Building looks back over the major events that helped to create the most extraordinary construction project the capital has ever seen

Friday’s Olympic opening ceremony is set to be viewed by four billion people across the globe. It marks the culmination of seven years of incredible hard work, not just by the athletes set to take part, but by the organisers and the construction firms that have made the £9.3bn Games possible. Building has been covering the mammoth project since the moment International Olympics Committee president Jacques Rogge awarded the Games to London in 2005.

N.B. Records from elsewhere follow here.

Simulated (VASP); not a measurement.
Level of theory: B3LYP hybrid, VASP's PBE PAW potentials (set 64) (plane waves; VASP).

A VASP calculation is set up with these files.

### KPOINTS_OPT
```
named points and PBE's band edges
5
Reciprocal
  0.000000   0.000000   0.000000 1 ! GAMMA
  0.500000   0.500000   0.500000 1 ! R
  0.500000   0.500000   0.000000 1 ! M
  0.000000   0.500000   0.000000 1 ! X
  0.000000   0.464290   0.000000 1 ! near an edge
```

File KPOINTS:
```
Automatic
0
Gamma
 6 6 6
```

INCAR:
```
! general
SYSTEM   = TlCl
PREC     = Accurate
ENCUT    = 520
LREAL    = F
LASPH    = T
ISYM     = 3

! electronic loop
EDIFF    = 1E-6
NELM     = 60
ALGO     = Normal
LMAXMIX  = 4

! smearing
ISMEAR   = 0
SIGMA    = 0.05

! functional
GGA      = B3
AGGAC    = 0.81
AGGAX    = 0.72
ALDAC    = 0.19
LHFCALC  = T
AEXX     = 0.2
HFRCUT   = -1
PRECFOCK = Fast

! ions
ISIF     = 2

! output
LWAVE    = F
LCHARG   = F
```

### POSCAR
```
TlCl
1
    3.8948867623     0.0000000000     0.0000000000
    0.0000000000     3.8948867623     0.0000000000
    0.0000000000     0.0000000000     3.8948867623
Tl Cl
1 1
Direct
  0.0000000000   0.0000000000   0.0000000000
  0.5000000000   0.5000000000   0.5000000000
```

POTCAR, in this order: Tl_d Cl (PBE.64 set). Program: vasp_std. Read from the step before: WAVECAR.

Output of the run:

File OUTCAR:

We have pulled together 12 key construction moments, without which Friday’s ceremony would not be taking place. Today we look at the first two of these before revealing more tomorrow - look out for the full 12 key moments in Friday’s feature in print and online.

July 2005

Winning the bid, and the legacy promise

No one who was in Trafalgar Square on 6 July 2005, or saw the announcement on television, is likely to forget the eruption of joy that followed the awarding of the 2012 Olympics to the UK. It was a joy shared in the boardrooms of major UK construction firms: share prices soared on the day of the win. But then the harsh reality was felt by those who had come up with the £3.2bn bid. The decision was won on a promise to deliver regeneration - now that promise had to become reality.

In January 2004 masterplanner Edaw, now part of Aecom, had published its plans for the regeneration of the Lower Lea Valley to host the Games. Its planning permission promised 9,000 homes in the area - to rigorous environmental standards and half of them affordable - a raft of major new venues, 93,000ft2 of Olympic media facilities, and a new park for London. Renewal pledges made in the winning bid included the need to determine legacy uses before constructing many of the buildings, and a commitment to employ 9,000 staff, as well as putting money into training construction workers.


November 2005


David Higgins is appointed ODA boss

The appointment of David Higgins, the former chief executive of regeneration agency English Partnerships, was the most important - and best - early decision made by then Olympics minister Tessa Jowell. Tipped for the role from soon after the Games were awarded, the relaxed Australian had impressed in turning around English Partnerships from a virtual basket case to a smooth ship in less than three years, but it was his experience at Lend Lease working on the Sydney Olympics that was most relevant.

Higgins’ most important early call was in deciding to look again at the Olympic masterplan drafted by Edaw. He saw quickly that the expansive site planned by Edaw would only add to costs that were already being forced upwards. He ordered detailed design work to be put on hold while the masterplan was reworked by Edaw, along with partners Allies
& Morrison, Arup, Atkins, Buro Happold, Foreign Office Architects and HOK Sport.

The result, announced in June 2006, was a more compact site, with the media and broadcast centre moved from Stratford City to Hackney Wick, and the velodrome moved south of the A12. Although costs were still revised upwards, the increases would have been higher without the changes.